%%bash
pip install cartopy > /dev/null
pip install xarray > /dev/null

mkdir storm_mode
cd storm_mode
wget -nc -q https://raw.githubusercontent.com/ahaberlie/unidata-workshop-2018/refs/heads/master/workshop/data/training/sample_train_data.csv
wget -nc -q https://raw.githubusercontent.com/ahaberlie/unidata-workshop-2018/refs/heads/master/workshop/data/training/sample_test_data.csv

Chapter 8.2 - Clustering¶

Clustering (or Cluster Analysis describes a group of unsupervised machine learning techniques. The purpose of these techniques is to organize unlabled samples (and their associated feature vectors) into meaningful groups. Ideal groups will promote within group similarity and between group differences.

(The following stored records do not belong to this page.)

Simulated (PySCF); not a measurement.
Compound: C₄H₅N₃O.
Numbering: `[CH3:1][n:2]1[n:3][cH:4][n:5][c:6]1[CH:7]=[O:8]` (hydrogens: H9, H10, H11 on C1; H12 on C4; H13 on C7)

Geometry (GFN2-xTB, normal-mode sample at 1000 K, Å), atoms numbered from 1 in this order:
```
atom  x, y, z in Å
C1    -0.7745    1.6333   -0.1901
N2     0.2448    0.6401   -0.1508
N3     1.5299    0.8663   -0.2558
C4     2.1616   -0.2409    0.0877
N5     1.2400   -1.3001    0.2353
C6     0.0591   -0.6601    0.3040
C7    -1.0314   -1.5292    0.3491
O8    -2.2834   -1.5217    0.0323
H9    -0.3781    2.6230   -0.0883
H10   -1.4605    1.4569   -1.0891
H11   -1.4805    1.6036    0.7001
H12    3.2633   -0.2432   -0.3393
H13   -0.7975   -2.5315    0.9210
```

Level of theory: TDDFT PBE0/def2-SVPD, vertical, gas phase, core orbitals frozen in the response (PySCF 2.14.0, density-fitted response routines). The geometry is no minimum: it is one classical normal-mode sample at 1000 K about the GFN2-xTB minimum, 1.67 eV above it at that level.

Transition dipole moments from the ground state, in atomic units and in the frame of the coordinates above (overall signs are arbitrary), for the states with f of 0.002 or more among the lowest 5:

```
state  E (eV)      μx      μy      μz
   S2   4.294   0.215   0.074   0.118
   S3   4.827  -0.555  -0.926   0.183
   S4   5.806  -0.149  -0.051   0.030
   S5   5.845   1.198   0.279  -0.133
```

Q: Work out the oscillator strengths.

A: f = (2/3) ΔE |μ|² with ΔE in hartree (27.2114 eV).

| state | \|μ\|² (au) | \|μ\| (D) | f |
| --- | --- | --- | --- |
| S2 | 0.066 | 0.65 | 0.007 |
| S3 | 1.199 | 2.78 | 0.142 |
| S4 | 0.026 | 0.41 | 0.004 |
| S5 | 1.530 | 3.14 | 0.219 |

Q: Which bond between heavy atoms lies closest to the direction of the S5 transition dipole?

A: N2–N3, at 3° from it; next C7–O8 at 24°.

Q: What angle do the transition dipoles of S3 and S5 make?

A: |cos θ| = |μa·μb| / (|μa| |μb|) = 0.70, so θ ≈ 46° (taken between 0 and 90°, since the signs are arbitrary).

There are many clustering algorithms, but in this chapter we will focus on the following:

Chapter 8.2.1 - k-means clustering¶

This clustering approach uses “cluster centers” to partition the data into groups. The user (e.g., you) decides how many cluster centers to use and the algorithm generates these points within the existing parameter space (determined from the samples). Then, each sample is assigned to “closest” cluster sample. The centroid of each cluster is found, which serves as the “new” cluster center. This process is repeated until some condition is met. For example, you might set a maximum amount of times the center is recalculated, or you may have a threshold that determines the minimum amount of samples that change groups.

The “closest” cluster center can be determined in a number of ways, but the easiest to understand is euclidean distance.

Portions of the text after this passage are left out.